Sports Capital Journalism Program

ATLANTA – In January, 1996, Grambling State coaching legend Eddie Robinson and his grandson Eddie Robinson III were among those in attendance at Sun Devil Stadium in Tempe, Ariz., watching Nebraska produce one of the most overwhelming championship victories in the modern history of major college football.

On the Nebraska sideline, Scott Frost, a redshirt transfer player, watched as the Cornhuskers demolished the No. 2-ranked Florida Gators, 62-24, in the Fiesta Bowl.

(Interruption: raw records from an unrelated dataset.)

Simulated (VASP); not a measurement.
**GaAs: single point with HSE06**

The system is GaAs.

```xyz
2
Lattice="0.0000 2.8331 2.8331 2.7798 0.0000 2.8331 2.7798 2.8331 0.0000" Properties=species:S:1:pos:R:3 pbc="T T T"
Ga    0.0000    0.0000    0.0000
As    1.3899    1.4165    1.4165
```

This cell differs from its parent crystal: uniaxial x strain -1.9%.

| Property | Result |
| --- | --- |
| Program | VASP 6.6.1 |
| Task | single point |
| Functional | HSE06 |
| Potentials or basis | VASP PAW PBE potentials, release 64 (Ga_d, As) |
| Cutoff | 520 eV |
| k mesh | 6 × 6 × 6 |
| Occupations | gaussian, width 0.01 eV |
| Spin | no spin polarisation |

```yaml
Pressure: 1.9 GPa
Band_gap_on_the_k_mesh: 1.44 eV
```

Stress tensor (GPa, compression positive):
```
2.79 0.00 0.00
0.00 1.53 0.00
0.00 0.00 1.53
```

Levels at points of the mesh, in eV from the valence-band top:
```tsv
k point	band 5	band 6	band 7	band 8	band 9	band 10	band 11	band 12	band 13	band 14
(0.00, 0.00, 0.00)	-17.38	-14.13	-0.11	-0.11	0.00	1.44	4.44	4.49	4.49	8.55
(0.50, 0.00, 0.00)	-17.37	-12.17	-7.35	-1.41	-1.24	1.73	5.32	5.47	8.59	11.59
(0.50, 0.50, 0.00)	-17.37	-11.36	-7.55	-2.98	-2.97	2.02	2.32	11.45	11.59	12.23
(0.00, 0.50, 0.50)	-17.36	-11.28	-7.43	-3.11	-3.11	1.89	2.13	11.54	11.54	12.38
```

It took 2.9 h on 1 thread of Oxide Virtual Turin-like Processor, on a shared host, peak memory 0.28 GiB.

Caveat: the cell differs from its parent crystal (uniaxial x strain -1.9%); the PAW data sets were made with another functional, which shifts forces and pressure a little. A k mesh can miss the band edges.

A little more than 22 years later, Eddie Robinson III was presenting Frost with the Eddie Robinson Coach of the Year Award as voted by members of the Football Writers Association of America. Frost led the University of Central Florida to a 13-0 record including a 34-27 Chick-fil-A Peach Bowl victory over Auburn.

“Researching the Robinson family and Coach Robinson, it makes me feel more honored to receive this award,” Frost said. “He took over Grambling in 1941 from what I read and they went 3-5-1 that first year. In his second season they went undefeated at 9-0. I think there’s some symmetry there.”

Frost came to UCF from Oregon in 2016 after seven seasons as an assistant. During one of Frost’s three seasons as offensive coordinator, quarterback Marcus Mariota won the Heisman Trophy.

The UCF program had a record of 0-12 in 2015. During Frost’s first year, UCF went 6-7 with an appearance in the AutoNation Cure Bowl. Despite the quick turnaround, no one could have expected what Frost and UCF would have in store for 2017.

The Knights became the first team in the history of the NCAA Football Bowl Subdivision to go from a winless season to an undefeated season within two years. On Dec. 2, Frost was introduced as the coach at his alma mater.

“Reading about Coach Robinson and knowing what I know about him, he was there for his players,” Frost said. “I read that he coached other sports. He was the bandleader. The cheerleader sponsor. He lined the field himself…

“Being a coach is about sacrifice and making sure that people know that you care about them and sacrificing yourself to help them. I had a staff of coaches that did that. I think that led to the relationship we had with the players. Even with us departing, we were still one big family and everyone was fighting for each other.”

First awarded to Ohio State’s Woody Hayes in 1957 by the FWAA, the award has included a long list of distinguished coaches. Frost was the first coach from a Florida school to win the award. In 1997, Frost led Nebraska to a 13-0 record as the starting quarterback, and 20 years later he did the same thing for UCF as a head coach. This accomplishment makes him the first man to lead a team to a 13-0 record as both a player and a head coach.

It was in 1997, the year that Robinson retired from coaching, that the award was officially named after him. With 408 wins during his 55-year career, Robinson is remembered as one of the greatest coaches of all-time but it also remembered highly for all of the work he did to change the game of football for the better.

In 2007 Robinson passed away at 88 but his legacy lives on through his family and through the honor that is awarded each year to college football’s top coach.

“Whoever is the recipient of the award, I’ll always go and try to see if I can connect some dots and find if there is a relationship with grandpops,” Robinson III said. “I just try to find some synergy between Eddie Robinson and the coach of the year recipient.

“I followed Coach Frost as a player at Nebraska as I followed Nebraska football because of Coach Tom Osborne and his relationship with my grandfather.”

Robinson III has been eager to continue the family tradition.

“When the Football Writers Association of America honored not only him but the family by naming the award after him, we couldn’t do anything but have buy-in,” Robinson III said. “Growing up I knew what my grandfather stood for. All that’s right with football and all that’s right about this country…

“That’s part of keeping his legacy alive and this is a very important piece to keeping his legacy alive.”